The good one I almost left
Stories · ~560 words · 3 min read · published 9 June 2026 · by Wouch (Composite)
In brief
A healthy relationship can feel boring when the nervous system has learned to recognize uncertainty and vigilance as chemistry. With a steady partner, the absence of alarm may initially feel like flatness; over time, that quiet can reveal itself as the unfamiliar experience of safety.
The problem with the good one was that nothing was wrong, and I did not know how to be with someone when nothing was wrong.
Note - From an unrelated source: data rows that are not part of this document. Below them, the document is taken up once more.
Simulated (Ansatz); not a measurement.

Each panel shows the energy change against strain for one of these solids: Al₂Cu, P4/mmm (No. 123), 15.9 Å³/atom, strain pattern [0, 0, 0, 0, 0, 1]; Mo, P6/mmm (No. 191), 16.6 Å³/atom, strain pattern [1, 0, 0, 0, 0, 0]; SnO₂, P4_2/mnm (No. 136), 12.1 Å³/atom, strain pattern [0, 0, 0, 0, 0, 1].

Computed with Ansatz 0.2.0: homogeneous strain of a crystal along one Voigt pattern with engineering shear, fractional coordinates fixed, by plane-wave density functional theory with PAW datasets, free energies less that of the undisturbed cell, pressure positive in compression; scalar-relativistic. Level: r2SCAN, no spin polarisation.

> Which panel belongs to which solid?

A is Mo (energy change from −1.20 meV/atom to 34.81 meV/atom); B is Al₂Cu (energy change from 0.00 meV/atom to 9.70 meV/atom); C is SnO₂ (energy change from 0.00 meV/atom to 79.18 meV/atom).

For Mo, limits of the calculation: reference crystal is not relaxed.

This is a composite, but I have met this exact dilemma in many forms, including my own. The setup is almost a cliché, which is part of why it is so easy to miss while it is happening. You meet someone kind. They are consistent. They text when they say they will. They are not playing a game, because they do not know the game exists. And instead of relief, you feel a slow, confusing flatness, and somewhere around the third month you hear yourself thinking the sentence that ends so many of these: there's just no spark.
I had a very reliable spark detector, and it had never once led me anywhere good. The people who lit it up were the ones who kept me guessing, the ones whose attention had to be earned and re-earned, the ones who made me feel, in the language I would have used then, alive. What I called aliveness, I understand now, was vigilance. My system was lit up because it was on alert. The intensity I had spent my whole dating life chasing was the feeling of not being safe yet.
So when the good one came along and my system was, for once, not on alert, it had nothing to report. No spark, because no threat. And I nearly read that silence as a verdict and left.
What stopped me was not a feeling - feelings were exactly what was misleading me - but something closer to an experiment. I had encountered the idea, in one of the essays, that the absence of intensity with a steady person is often just the absence of alarm, and that it tends to ease as steadiness starts to feel safe rather than flat. I did not believe it. But I was tired enough of my own track record to try acting against the spark for once, to stay in the flatness and watch what it did over time rather than treating month three as the deadline it had always been.
It did not transform overnight. For a while the flatness stayed flat and I felt like I was forcing something. And then, slowly, in a way I almost missed, the quiet stopped feeling like absence and started feeling like room. I could exhale around this person. I was not performing, not strategising, not braced. The thing I had labelled boredom revealed itself, over months, to be the first time in my adult life that a relationship had not required me to be vigilant. I had mistaken peace for nothing, because nothing was the only word my history had for it.
I am with the good one still, in the composite and in more real lives than I can count. I think about how close I came to leaving - not because anything was wrong, but precisely because nothing was, and I had been trained to need something to be. If you are dating someone kind and steady and you keep waiting to feel the old electricity, I am not going to tell you that the absence of a spark never matters. Sometimes it does. I am only going to ask you to make sure that what you are calling boredom is not, in fact, the unfamiliar feeling of finally being safe.